How to fight 21st century financial crime with 19th century tools

A US House of Representatives committee is investigating whether federal securities regulators are using last century's tools to review corporations' books. House Oversight Committee Chairman Darrell Issa penned a stiff missive to Securities and Exchange Commission Chair Mary Jo White asking for an explanation of why the regulator has been so slow to embrace the use of eXtensible Business Reporting Language, or XBRL.

White has been wanting more funds to hire additional staff but apparently is less interested in moving to XBRL. Issa pointed out that interactive data in financial reporting offers the opportunity for increased speed, accuracy and usability through automation. While the SEC's is aware of interactive data's potential, it is surprising that it has not yet integrated interactive data into its internal review processes to improve efficiency or reduce costs, Issa wrote. Instead the regulator was relying on "printouts, pencils and calculators".
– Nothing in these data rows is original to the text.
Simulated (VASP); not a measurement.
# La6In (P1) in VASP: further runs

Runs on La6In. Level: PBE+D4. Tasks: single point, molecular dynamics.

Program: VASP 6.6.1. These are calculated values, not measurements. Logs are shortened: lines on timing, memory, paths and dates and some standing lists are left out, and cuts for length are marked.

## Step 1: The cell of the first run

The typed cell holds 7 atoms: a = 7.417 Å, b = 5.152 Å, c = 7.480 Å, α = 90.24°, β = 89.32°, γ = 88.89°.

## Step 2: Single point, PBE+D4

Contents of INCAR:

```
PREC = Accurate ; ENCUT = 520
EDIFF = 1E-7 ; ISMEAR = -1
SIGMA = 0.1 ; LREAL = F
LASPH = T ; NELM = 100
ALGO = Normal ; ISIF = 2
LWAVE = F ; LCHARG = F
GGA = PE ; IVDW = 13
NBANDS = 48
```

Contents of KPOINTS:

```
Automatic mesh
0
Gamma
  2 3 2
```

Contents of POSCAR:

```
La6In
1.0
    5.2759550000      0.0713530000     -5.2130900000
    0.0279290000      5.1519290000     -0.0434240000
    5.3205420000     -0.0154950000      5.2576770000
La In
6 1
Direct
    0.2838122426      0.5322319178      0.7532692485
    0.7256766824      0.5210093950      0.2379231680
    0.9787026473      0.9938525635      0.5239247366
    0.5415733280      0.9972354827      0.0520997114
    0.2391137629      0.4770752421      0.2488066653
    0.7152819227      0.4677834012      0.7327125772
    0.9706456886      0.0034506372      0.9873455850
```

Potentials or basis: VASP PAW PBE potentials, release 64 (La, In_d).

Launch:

In 2008, the SEC adopted a rule mandating companies and mutual funds submit XBRL versions of their financial statements in addition to routine text format. The open-standard software labels financial statements with computer-readable tags that can be read like barcodes to help investors more easily find and compare information about companies.

But a Republican committee aide said former SEC staffers told the panel that the commission fails to utilize the information it gets and instead resorts to pencils and calculators.